Event summary combining transcript, slides, and related documents.

Logotype for Heritage Financial Corporation

Proxy filing summary

20 Mar, 2026

Executive summary

  • The 2026 annual meeting will be held virtually on May 7, 2026, with shareholders voting on director elections, executive compensation, and auditor ratification.

  • Eleven directors are nominated for one-year terms, with ten being independent and a diverse mix of gender, ethnicity, and expertise.

  • 2025 saw improved profitability, net interest margin expansion, and a 4.1% increase in deposits, despite a slight decrease in total assets and pre-tax losses from balance sheet restructuring.

  • The merger with Olympic Bancorp was completed in January 2026, incurring $1.0 million in pre-tax merger costs in 2025.

Voting matters and shareholder proposals

  • Shareholders will vote on: (1) election of eleven directors, (2) advisory approval of executive compensation, and (3) ratification of Crowe LLP as independent auditor for 2026.

  • Board recommends voting FOR all proposals.

  • Shareholder proposals for the 2027 meeting must be submitted by November 20, 2026.

Board of directors and corporate governance

  • Board consists of 11 members, 91% independent, with four women and two ethnically diverse directors.

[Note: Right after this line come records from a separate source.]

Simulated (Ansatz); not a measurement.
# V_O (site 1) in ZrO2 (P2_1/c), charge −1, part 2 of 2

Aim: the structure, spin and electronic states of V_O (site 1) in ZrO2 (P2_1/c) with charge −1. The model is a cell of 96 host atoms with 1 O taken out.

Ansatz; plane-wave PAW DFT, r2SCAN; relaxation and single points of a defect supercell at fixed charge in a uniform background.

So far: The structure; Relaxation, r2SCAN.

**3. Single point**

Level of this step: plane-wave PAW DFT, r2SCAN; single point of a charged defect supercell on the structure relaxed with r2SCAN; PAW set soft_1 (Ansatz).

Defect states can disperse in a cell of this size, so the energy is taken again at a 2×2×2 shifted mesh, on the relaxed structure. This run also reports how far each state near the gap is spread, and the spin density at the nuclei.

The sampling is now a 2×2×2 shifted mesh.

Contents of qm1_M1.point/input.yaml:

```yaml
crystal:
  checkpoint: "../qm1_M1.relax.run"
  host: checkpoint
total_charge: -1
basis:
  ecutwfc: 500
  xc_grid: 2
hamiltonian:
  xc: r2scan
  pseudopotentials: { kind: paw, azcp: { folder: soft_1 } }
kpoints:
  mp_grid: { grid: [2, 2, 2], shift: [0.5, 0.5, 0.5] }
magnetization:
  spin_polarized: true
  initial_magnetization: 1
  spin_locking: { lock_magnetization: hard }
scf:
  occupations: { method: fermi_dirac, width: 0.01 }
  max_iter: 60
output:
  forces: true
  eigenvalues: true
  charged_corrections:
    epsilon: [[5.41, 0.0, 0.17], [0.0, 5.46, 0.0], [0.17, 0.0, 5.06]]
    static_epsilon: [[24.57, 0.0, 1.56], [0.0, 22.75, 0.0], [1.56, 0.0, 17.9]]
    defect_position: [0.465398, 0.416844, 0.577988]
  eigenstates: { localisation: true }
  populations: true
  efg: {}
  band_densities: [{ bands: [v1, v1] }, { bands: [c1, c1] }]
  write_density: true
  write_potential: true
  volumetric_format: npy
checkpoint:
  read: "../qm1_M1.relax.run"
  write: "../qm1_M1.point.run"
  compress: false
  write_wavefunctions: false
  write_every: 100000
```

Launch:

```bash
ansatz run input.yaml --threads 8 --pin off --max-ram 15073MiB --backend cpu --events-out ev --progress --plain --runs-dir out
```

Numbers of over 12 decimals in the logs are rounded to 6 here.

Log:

  • Committees include Audit and Finance, Compensation, Corporate Governance and Nominating, and Risk and Technology, all with independent chairs.

  • Board and committee performance is evaluated annually, with a focus on diversity, succession planning, and shareholder engagement.

  • Directors must own stock equal to three times their annual cash retainer; CEO must own three times base salary.